Wealth, War, and Society in Early America: Insights from the APS Manuscript Collections

Donovan Fifield researches the economic, social, political, and military history of Colonial North America. His other academic interests include global...

Header Image: A letter from Anthony Butler to Joseph Shippen dated October 6, 1788 concerning news of compensation to Pennsylvania proprietors from Great Britain “for the losses they have sustained in this Country…” Burd-Shippen Papers, Series 1: Correspondence, Box 4, American Philosophical Society. Philadelphia, PA.

My current research project examines the relationship between war, finance, and political power in the American northeast between 1739 and 1789. Focusing on the period from the War of Jenkins’ Ear through the American Revolution, I portray these events as parts of a singular process of imperial state-building and development of colonial economic autonomy and financialization. Provisioning and financing armies and navies across significant distances fostered decentralized war economies. I also examine how political influence over the economy of early America allowed well-connected individuals to accumulate wealth and social power through the era of the American Revolution.

The manuscript holdings at the American Philosophical Society contain extensive and informative materials on late-18th-century land speculation, public finance, governance by merchant elites in Pennsylvania, and a significant body of other documents illuminating the relationship between property, capital, and the state in the half century preceding the American Revolution as well as the early national period. The George Clymer papers contain many standardized written instruments printed for the conveyance of land. These written instruments reveal the economic, political, and legal structures supporting the acquisition of land among the 18th-century American merchant class. These records show how wealthy citizens of the early United States, such Edward Price, Tench Francis, and Henry Drinker exchanged tracts of land. They also illustrate the role of judges, such as George Bryan of the Pennsylvania Supreme Court, who oversaw attestation to the exchanges of land in the early republic. Further documents within the collections of the APS indicate the significant, recurrent, legal transactions necessary to support investment in land speculation in the 1780s. For example, the extensive articles of agreement between George Clymer and others regulated the sale of the “Franklin Patent” lands by setting price floors, rules of accounting, determining power of attorney, terms on which to settle with squatters, and public provisions such as schools for settlers.

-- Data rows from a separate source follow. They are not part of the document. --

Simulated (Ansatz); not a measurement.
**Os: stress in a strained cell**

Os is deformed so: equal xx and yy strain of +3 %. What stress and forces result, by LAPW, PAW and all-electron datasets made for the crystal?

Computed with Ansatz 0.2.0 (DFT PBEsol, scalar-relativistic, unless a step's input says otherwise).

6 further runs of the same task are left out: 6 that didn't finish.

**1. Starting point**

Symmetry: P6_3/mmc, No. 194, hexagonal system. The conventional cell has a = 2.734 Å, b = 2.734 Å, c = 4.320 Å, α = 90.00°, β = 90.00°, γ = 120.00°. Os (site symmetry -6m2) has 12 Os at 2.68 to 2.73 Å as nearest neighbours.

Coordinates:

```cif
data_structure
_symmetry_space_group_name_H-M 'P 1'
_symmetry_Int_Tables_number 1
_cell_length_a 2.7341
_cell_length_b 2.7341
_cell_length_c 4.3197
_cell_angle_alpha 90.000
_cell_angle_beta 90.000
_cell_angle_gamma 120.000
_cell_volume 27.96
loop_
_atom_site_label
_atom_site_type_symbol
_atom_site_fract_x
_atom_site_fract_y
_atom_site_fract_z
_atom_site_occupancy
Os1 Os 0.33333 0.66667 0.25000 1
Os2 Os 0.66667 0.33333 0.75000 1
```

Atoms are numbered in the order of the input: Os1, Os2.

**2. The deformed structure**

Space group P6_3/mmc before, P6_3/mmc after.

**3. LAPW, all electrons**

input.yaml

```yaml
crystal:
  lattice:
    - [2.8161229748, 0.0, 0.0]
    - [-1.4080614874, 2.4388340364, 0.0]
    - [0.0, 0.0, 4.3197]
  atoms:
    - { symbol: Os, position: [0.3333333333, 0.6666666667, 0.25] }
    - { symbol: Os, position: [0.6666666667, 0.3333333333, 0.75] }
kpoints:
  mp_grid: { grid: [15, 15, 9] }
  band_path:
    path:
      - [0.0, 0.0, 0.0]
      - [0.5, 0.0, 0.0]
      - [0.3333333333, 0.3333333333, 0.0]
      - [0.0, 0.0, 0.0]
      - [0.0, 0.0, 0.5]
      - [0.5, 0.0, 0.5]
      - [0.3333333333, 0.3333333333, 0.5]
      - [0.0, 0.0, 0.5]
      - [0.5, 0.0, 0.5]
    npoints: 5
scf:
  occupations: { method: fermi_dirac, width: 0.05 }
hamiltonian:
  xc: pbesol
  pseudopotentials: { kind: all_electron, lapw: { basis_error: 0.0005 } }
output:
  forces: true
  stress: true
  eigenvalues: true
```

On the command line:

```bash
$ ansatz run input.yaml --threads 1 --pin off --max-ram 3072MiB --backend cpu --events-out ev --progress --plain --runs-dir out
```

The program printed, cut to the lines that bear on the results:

The manuscripts at the APS provide information bridging the social, economic, military, and administrative histories of the colonial and Revolutionary eras of American history. The Burd-Shippen Papers document an extensive network of family, martial, mercantile, and political interaction in mid-18th-century Pennsylvania. The collection offers a broad chronological arc of the activities of the Shippen merchant family and particularly their interactions with the family member Colonel James Burd during the French and Indian War. These records show the family-based development of western settlement and the colonial American state. They further indicate the critical overlap between urban commerce and the formation of town governments in Pennsylvania. Examples from this collection include correspondence between figures such as James Burd, Thomas Cookson, James Hamilton, Thomas Barkley, and Johannes Kern concerning land deeds and financial instruments used to finance and establish legal rights of ownership in early Lancaster. Letters in this collection reveal the inter-regional and transatlantic commercial networks involved in the social and economic development of Pennsylvania in the second half of the 18th century. Correspondence indicates the importance of trading ties between Philadelphia and Maryland, the circulation of bills payable in London, and the pervasive influence of transatlantic credit structures. Supplementing such correspondence are mercantile and personal financial accounts, such as those of Robert Philip and John Hollingsworth, which record routine business of debt collection, wage payment, and the logistical management of shipping. These accounts record the vital role of the flour and iron trade as sources of mercantile wealth which merchant families like the Burds and Shippens channeled into the establishment of towns. Such records indicate that Philadelphia’s merchant families served as a key nexus between Atlantic commerce and the militarizing frontier towns to the west.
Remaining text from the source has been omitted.